The latest drought in the Horn of Africa has dominated the news in past weeks with nightly televised film of emaciated people barely subsisting on parched land. But an analysis reprinted from Guardian News and Media in the Sunday Star Times on July 24 suggests this latest of many to hit this region is as preventable as the others have been.
John Vidal reports there is nothing new and that in future there is no doubt climate change will make these areas of Africa harder to live in.
‘But to pin this crisis on drought or climate change is wrong. This is an entirely predictable, man-made disaster, [due to the insecurity and lack of government in Somalia and diminishing land available to nomadic pastoralists] with little new about it except the numbers of people on the move…

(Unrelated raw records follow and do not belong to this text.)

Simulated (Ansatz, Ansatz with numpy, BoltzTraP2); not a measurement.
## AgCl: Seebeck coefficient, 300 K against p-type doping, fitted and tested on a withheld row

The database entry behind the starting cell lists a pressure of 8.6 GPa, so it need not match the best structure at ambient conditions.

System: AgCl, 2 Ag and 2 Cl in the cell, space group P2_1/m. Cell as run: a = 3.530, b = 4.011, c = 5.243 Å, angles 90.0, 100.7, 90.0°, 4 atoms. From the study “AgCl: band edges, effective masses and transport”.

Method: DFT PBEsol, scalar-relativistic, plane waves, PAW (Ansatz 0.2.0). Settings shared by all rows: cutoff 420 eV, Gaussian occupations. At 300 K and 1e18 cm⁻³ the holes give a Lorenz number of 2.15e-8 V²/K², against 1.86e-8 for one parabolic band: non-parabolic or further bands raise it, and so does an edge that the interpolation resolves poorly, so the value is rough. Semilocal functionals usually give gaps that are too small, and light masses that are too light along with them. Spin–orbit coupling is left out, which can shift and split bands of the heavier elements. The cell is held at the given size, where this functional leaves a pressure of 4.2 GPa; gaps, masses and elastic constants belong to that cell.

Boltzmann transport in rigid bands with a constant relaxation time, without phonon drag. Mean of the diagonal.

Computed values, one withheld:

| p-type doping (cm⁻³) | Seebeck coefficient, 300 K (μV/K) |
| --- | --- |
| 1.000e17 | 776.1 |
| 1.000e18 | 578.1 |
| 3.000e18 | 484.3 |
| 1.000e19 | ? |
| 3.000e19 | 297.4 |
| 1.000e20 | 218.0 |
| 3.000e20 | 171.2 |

‘The fleeing Somalis seen on TV are the same people the United Nations warned about in 2008 when it said that one in six were at risk of starvation. The same [donor] governments who were slow to respond then are the ones who have been unwilling to help now.’
Often when observing the plight of other countries the problems that beset our own country are most starkly highlighted.
Sure no one dies of starvation in this lush land but there are the same issues of inequality in New Zealand as in African countries. Those in government whose decisions directly affect the majority are not usually living the same harsh conditions.
New Zealand’s prime minister is unlikely to face the same struggle for nourishing food as the children living in sole-parent families in this country. It has been noted that while the country strives to adjust its spending to cope with a repressed economy as well as the demands of rebuilding in Christchurch, the government seems reluctant to review its 2010 tax cuts which gave top income earners the biggest boost and left the majority with a much smaller, if any, increase in income.
The Catholic response
The principle of the common good in Catholic Social Teaching calls for bold and generous action. The US Catholic Bishops Conference quoted Pope John Paul II in 2001, ‘Interdependence must be transformed into solidarity … the stronger and richer nations must have a sense of moral responsibility for the other nations so that a real international system may be established which will rest on the foundation of the equality of all peoples and on the necessary respect for their legitimate differences.’ Global Climate Change: A Plea for Dialogue, Prudence and the Common Good, USCCB, 2001 #29.
As Catholics we need to be concerned for those who are suffering be they the children of our own country, or those struggling to make a living from parched land on the other side of the world. This concern can be shown
• by responding to Caritas’ Horn of Africa appeal
• in the way we use our own resources,
• in educating ourselves about the issues that impact on others,
• in recognising the role of our government in international fora and discussing our concerns with our local MP, and
• in voting for the government most likely to act on our concerns whether redressing national inequality, or advocating international solutions that most favourably address the needs of those least able to help themselves.